Morgan Stanley to Hire 75 in Push for Latin American Wealthyby
Bank sees opening as international firms retreat from region
Hires are in addition to 75 people brought on in past 2 years
Morgan Stanley expects to hire 75 advisers in the U.S. this year to target rich Latin Americans investing in the world’s biggest economy, part of a strategy to focus on the region as other international banks retreat.
“We plan to continue to recruit successful teams from our competition this year,” James Jesse, the New York-based firm’s head of international wealth management, said in an interview. One of the bank’s strategies is to attract ultra-high-net-worth individuals by offering them resources similar to those available to institutional clients such as hedge funds and corporations, including economic and equity research, investing strategies, hedging and bespoke products, Jesse said.
The new hires would bring to 435 the number of people Morgan Stanley has helping foreigners with their U.S. investments, after the company added 75 advisers with $25 billion in assets under management during the past two years, Jesse said. Morgan Stanley’s worldwide wealth-management business had a total of 15,889 advisers with $1.98 trillion of client assets as of the end of December.

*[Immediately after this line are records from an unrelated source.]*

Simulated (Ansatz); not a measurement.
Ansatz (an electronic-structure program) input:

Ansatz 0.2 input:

The firm has been relying on higher profit margins in the wealth-management and brokerage businesses to help counter a decline in bond-trading revenue and stricter capital requirements in the wake of the financial crisis. About half of its $35 billion in net revenue last year came from managing investments and wealth.
Credit Suisse Group AG said in October it would wind down its U.S. private-banking operations because it didn’t have the scale needed to compete without significant new investments. Morgan Stanley negotiated an exclusive deal to recruit 35 U.S. advisers at the Zurich-based firm who cover Latin American clients, while Wells Fargo & Co. reached a deal for its roughly 250 brokers who focus on domestic clients.
“Close to 100 percent of the Credit Suisse advisers have signed their letters to join Morgan Stanley," Jesse said.
Wealthy individuals have about $10 trillion invested outside their own countries, according to Morgan Stanley. Roughly $1.4 trillion is in the U.S., with $900 billion of that from Latin Americans. High-net-worth clients from that region represent about 70 percent of the bank’s international wealth-management business, accounting for approximately $90 billion in assets under management, more than any other firm, Jesse said.
Bank of America
Morgan Stanley is also hiring teams from competitors such as Bank of America Corp., which last year shifted its strategy for international investors to serve richer clients. Existing international accounts at the Charlotte, North Carolina-based bank must maintain a minimum $1 million balance, up from $500,000, while new accounts must have between $2.5 million and $5 million. Morgan Stanley accepts clients with a minimum of $500,000.
Bank of America is also adding resources to the Merrill Lynch wealth-management business to serve clients investing in the U.S. who fit the new criteria, according to a spokesperson. Latin America is an important core market, with the bank serving clients in Brazil, Chile, Colombia, the Dominican Republic, Mexico, Panama and Peru. The bank said in January that it hired Fabio Concesi from Citigroup Inc. for its Miami office and Teresa Valdes-Fauli Weintraub in Coral Gables, Florida, from Fiduciary Trust International.
Jesse said Morgan Stanley has 12 offices serving Latin American individuals, with the largest in New York City and Miami.
The U.S. has emerged as one of the top destinations for wealth invested by individuals outside their own countries, behind traditional offshore sites such as Switzerland, the U.K., the Caribbean and Singapore, according to Morgan Stanley. Many families have second homes in the U.S., send their children to American universities or are looking for residency, Jesse said.
John Moore, Morgan Stanley’s chairman for the Latin American business, said economic and political instability in the region in the past few years is adding to the argument that wealthy investors shouldn’t have all their assets managed locally.
“We have found increasing opportunities to connect our individual and family-office clients to advisory, financing and other banking services," Moore said. “In Latin America, relationships are critical and tight-knit," he said, adding that “the wealth network is highly complementary to our other activities in the region and beyond.”
About 30 percent of Morgan Stanley’s business in Latin America comes from wealth management, Moore said.